Suzuki method
The Suzuki method is a mid-20th-century music curriculum and teaching method created by Japanese violinist and pedagogue Shinichi Suzuki.[1] The method claims to create a reinforcing environment for learning music for young learners.
Background[edit]
The Suzuki Method was conceived in the mid-20th century by Shinichi Suzuki, a Japanese violin salesman. Suzuki noticed that children pick up their native language quickly, whereas adults consider even dialects "difficult" to learn but are spoken with ease by children at age five or six. He reasoned that if children have the skill to acquire their native language, they might have the ability to become proficient on a musical instrument. Suzuki decided to develop a teaching method after a conversation with Leonor Michaelis, who was Professor of Biochemistry at the University of Nagoya.[2]
Suzuki pioneered the idea that a preschool age children could learn to play the violin if the learning steps were small enough and the instrument was scaled down to fit their body. He modeled his method, which he called "Talent Education" (才能教育, sainō kyōiku), after his theories of natural language acquisition. Suzuki believed that every child, if properly taught, was capable of a high level of musical achievement. He also made it clear that the goal of such musical education was to raise generations of children with "noble hearts"[3] as opposed to creating famous musical prodigies.

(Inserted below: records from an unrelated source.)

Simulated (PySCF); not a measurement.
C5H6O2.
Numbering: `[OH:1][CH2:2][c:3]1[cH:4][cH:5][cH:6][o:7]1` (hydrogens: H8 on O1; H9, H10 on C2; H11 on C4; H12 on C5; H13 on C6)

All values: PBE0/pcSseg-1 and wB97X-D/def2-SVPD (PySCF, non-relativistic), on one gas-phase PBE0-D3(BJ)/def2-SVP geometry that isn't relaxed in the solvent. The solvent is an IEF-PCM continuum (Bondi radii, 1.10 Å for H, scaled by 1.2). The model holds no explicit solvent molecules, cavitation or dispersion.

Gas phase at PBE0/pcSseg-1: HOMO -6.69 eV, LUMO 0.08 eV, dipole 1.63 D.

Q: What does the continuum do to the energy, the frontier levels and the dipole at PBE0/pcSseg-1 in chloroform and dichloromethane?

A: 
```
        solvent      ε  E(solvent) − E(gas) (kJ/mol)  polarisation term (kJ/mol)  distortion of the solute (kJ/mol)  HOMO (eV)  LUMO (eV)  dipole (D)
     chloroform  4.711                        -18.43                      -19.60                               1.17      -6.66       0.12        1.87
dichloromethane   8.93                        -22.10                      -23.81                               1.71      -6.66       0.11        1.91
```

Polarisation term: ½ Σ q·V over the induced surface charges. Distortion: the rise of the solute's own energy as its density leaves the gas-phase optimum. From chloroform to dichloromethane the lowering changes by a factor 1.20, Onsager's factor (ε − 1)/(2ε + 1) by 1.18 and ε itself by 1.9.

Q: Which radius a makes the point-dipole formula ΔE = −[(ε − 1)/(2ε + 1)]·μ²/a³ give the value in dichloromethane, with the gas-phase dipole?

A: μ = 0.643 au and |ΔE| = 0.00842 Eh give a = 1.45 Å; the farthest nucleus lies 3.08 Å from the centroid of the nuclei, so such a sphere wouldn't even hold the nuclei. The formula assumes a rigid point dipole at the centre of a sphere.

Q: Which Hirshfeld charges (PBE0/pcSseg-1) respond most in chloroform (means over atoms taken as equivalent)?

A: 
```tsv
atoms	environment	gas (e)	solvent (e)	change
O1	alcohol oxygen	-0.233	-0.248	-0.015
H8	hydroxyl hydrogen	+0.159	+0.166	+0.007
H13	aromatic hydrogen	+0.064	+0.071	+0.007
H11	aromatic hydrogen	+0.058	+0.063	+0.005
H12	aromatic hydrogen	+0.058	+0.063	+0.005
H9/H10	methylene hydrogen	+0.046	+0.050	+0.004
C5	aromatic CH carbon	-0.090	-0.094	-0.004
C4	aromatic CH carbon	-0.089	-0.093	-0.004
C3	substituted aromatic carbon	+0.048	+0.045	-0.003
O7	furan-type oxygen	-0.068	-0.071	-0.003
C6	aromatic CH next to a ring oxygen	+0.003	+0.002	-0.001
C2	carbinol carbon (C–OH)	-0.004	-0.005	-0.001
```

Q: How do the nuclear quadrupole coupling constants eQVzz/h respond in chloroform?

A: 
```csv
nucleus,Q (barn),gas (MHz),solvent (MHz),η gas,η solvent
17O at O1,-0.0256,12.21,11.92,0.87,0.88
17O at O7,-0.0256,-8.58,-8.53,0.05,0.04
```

Although Suzuki was a violinist, the method he founded is not a "school of violin playing" whose students can be identified by the set of techniques they use to play the violin. However, some of the technical concepts Suzuki taught his own students, such as the development of "tonalization," were so essential to his way of teaching that they have been carried over into the entire method. Other non-instrument specific techniques are used to implement the basic elements of the philosophy in each discipline.
Supplemental materials[edit]
Supplementary materials are also published under the Suzuki name, including some etudes, note-reading books, piano accompaniment parts, guitar accompaniment parts, duets, trios, string orchestra, and string quartet arrangements of Suzuki repertoire.